Concern about Siamak Pourzand
Organisation:
Iran recently escaped condemnation by the UN Human Rights Commission for the first time in 19 years. RSF is concerned however about the plight of journalist Siamak Pourzand (picture), who is gravely ill in prison.
Although several imprisoned journalists have been released on bail in recent weeks, Reporters Without Borders (Reporters sans frontières - RSF) said today it was greatly concerned about another, 71-year-old Siamak Pourzand (voir photo), who is ill and whose family has not had news of him for several weeks.
RSF secretary-general Robert Ménard meanwhile said he was "outraged" at the "perverse" failure to condemn Iran for the first time in 19 years at the just-ended UN Human Rights Commission meeting in Geneva. "Everyone knows the regime abuses freedom of expression on a daily basis," he said.
Twelve journalists are in jail in Iran, making the country the main prison for media workers in the Middle East. RSF has placed Ayatollah Ali Khamenei, the official Guide of the Islamic Republic, on its worldwide list of predators of press freedom.
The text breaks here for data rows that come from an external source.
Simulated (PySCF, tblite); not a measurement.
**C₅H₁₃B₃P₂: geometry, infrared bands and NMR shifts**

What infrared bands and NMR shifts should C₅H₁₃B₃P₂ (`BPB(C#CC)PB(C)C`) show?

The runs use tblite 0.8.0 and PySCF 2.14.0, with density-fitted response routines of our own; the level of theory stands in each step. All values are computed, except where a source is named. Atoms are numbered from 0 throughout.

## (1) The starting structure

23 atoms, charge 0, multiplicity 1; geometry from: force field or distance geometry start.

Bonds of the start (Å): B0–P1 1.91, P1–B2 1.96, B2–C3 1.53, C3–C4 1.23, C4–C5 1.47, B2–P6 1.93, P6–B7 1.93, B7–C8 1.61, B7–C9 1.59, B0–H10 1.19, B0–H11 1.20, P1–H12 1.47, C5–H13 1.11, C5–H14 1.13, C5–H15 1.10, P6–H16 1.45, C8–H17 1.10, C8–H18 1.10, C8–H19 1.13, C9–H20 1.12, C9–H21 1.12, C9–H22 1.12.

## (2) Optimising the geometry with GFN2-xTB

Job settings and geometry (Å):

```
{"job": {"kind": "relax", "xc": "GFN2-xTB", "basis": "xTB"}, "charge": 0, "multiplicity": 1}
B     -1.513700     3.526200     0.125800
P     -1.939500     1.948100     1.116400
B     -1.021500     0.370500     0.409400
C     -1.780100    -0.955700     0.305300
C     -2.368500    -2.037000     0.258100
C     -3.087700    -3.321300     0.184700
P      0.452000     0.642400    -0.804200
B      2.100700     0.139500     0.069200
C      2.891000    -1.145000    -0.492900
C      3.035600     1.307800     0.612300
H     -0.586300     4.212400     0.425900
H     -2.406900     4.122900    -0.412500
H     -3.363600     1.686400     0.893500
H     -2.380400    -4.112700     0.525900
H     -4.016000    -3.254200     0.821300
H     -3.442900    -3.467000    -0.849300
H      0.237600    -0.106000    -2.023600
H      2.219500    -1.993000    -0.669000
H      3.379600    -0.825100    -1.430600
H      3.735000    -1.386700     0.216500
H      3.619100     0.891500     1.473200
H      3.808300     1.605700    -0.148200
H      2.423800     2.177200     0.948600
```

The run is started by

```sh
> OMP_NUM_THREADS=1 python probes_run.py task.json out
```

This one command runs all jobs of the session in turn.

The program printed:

Pourzand's family has not had news of him since his sister visited him at the Amaken detention centre, near Teheran, in early March, when he seemed very ill. On 8 March, he phoned his daughter in the United States to confirm that his trial for subversion had begun two days earlier. He added: "You can count me as dead from now on."
He told the government daily newspaper Iran that he accepted all the charges against him and that he had no defence. RSF said at the time it was worried about psychological pressure to make him confess. The trial verdict is expected shortly.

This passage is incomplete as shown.